Big Talk Straight in No Kissin'

When The Killers’ Ronnie Vannucci unveiled solo side project Big Talk in 2011, it arrived with some high-profile names attached. The band’s self-titled debut was produced by Strokes/My Morning Jacket collaborator Joe Chiccarelli and featured mixing from the legendary Alan Moulder. In contrast, Big Talk’s self-released, PledgeMusic-supported sophomore effort, Straight in No Kissin’, was more casual: Vannucci started writing it while on tour in 2013, gathered the band to work on it last year while The Killers were on hiatus, and recorded it in a basement studio he built for the occasion.
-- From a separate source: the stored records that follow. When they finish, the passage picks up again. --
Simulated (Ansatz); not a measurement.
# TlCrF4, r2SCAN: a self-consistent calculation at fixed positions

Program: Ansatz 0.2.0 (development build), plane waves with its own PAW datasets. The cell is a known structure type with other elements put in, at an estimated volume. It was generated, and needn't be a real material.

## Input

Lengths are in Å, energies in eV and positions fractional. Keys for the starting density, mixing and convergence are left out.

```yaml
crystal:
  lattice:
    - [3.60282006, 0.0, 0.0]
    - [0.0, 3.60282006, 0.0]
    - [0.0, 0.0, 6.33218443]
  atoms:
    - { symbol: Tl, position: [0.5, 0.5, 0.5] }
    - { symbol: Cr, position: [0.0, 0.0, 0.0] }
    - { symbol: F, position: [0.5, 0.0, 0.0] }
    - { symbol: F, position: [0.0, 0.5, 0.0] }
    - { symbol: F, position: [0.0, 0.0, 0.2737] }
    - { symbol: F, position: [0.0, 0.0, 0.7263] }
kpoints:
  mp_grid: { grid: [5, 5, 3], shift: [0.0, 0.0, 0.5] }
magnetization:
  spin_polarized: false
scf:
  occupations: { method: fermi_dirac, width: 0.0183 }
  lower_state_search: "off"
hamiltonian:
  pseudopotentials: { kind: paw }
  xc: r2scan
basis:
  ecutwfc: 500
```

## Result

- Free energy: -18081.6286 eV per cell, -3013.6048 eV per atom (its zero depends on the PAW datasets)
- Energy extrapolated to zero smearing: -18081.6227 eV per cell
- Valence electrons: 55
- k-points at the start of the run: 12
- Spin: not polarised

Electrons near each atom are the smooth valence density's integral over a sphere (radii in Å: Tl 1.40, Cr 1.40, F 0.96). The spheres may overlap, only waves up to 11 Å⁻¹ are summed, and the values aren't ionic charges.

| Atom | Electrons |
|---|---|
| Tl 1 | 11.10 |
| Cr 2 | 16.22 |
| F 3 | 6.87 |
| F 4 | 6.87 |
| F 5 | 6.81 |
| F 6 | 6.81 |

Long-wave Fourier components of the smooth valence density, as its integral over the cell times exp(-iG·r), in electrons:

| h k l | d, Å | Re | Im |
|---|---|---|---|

The resulting music sounds nearly the same, at least stylistically: Straight in No Kissin’ is largely a no-frills, irony-free homage to ’70s and ’80s AOR, from blippy synth-pop à la the Cars (“What Happened to Delisa”) and power-pop with fellow Las Vegan Taylor Milne’s squealing guitar heroics (“The Void”) to Scary Monsters-era David Bowie (keyboard-swirled standout “Hold That Line”). Better still is the catchy, new wave-flavored “Cocktail Party,” which features a surging chorus stacked with harmonies and Vannucci’s rough-hewn lead vocals.

Yet the album’s low-key origins, along with the presence of new member Brooks Wackerman (who’s also Bad Religion’s drummer), do have a marked influence. The record feels looser and more energetic, and is more inclined to experimentation—as evidenced by punky power-pop song “Another Satellite,” and the equally brisk album-closer “Neon’s Not Enough Light,” whose falsetto-laden, glammy chorus is an obvious Queen homage. The end result is that Straight in No Kissin’ is yet another enjoyable rock ’n’ roll record with no pretense. If The Killers ever decide to call it a day, Vannucci should be just fine on his own.